[Math] Confusion on how to calculate mean value

combinatoricsintuitionprobabilitystatistics

I've done this type of thing in multiple classes over multiple years since high school, and still, when it's presented to me, I fumble around like a dope.

Consider a gas of $N_0$ non-interacting molecules enclosed in
a container of volume $V_0$. Focus attention on any sub-volume, $V$, of this
container and denote by $N$ the number of molecules located within this
sub-volume. Each molecule is equally likely to be located anywhere within
the container; hence the probability that a given molecule is located within
the sub-volume $V$ is simply equal to $\frac{V}{V_0}$.

(a) What is the mean number, $\bar{N}$, of molecules located within $V$? Express
your answer in terms of $N_0$, $V_0$, and $V$.

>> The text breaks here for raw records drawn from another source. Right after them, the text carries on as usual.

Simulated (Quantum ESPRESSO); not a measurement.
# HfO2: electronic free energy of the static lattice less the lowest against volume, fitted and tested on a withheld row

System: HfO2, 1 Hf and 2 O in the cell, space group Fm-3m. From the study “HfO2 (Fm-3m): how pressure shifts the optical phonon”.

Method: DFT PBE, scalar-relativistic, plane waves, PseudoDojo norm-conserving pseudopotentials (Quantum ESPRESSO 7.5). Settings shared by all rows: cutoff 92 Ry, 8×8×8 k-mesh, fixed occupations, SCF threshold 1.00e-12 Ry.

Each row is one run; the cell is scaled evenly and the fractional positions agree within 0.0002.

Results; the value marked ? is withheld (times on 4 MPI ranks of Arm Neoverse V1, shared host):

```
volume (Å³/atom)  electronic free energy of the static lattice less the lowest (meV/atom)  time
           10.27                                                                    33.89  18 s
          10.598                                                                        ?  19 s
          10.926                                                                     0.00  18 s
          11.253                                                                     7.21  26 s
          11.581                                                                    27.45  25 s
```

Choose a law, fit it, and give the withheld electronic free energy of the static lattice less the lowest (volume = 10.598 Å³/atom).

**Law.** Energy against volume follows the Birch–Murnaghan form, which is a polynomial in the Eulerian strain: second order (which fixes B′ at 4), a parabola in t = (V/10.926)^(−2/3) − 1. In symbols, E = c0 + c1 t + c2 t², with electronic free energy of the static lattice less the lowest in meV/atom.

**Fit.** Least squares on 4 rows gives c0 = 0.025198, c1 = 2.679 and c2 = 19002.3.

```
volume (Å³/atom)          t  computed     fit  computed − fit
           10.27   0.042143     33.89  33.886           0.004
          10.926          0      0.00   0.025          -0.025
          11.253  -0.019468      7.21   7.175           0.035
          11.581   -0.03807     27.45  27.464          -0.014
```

So, the probability of a given molecule being in $V$ is just $\frac{V}{V_0}$. These molecules are independent of one another; thus, the probability of two given molecules being in $V$ should be $\left( \frac{V}{V_0} \right)^2$, the probability of three given molecules in $V$ should be $\left( \frac{V}{V_0} \right)^3$, etc. … right?

The expected value of $N$ should be the sum of each outcome's probability multiplied by the outcome: $\bar{N} = \sum_{N = 1}^{N_0} \left( \frac{V}{V_0} \right)^NN$.

But this doesn't make sense; it should be the case that $\bar{N} \rightarrow N_0$ as $V \rightarrow V_0$. Clearly that does not happen in the above summation. I think, "Well, the probability is for a given particle. There are many ways that $V$ could have, say, 3 particles—there must be some issue with including duplicates."

So, I divide each term in the summation by $N!$, since there are $N!$ ways of creating a particular result. $\bar{N} = \sum_{N = 1}^{N_0} \left( \frac{V}{V_0} \right)^N \frac{1}{(N-1)!}$. This is definitely not right.

Aside from all the different little things I've tweaked, by far, the biggest problem is that all of these things make complete and total sense to me. There's a very fundamental intuition that I have that's both inconsistent with other "intuitions" on the same thing, and very wrong.

Could someone offer some help?

Best Answer

Think of the problem this way: each particle is a "trial" and the outcome of that trial is "success" if we find that particle inside the volume $V$. The probability of any given trial (particle) being found inside $V$ is $p = V/V_0$. Because the particles do not interact and are indistinguishable, then these trials are independent and identically distributed. So the number of successes $X$ in $n = N_0$ trials is a binomially distributed random variable with probability of success $p$, and the expected number of such successes is simply $\operatorname{E}[X] = np = N_0 V/V_0$.

This analogy also gives us the exact probability distribution for the number of particles found in $V$: it is $$\Pr[X = x] = \binom{N_0}{x} \left(\frac{V}{V_0}\right)^x \left(1 - \frac{V}{V_0}\right)^{N_0 - x}, \quad x = 0, 1, 2, \ldots, N_0.$$

We can prove that the expectation is $np$ by seeing that a binomial random variable is the sum of $n$ independent and identically distributed Bernoulli trials. That is to say, if particle $i$ (where $i \in \{1, 2, \ldots, N_0\}$) is found in the volume $V$, then $X_i = 1$ with probability $p = V/V_0$, otherwise $X_i = 0$. Then the expected value of $X_i$ is just $\operatorname{E}[X_i] = \Pr[X_i = 1] = p$, and the sum of $N_0$ such Bernoulli variables is $N_0 p = N_0 V/V_0$, as claimed.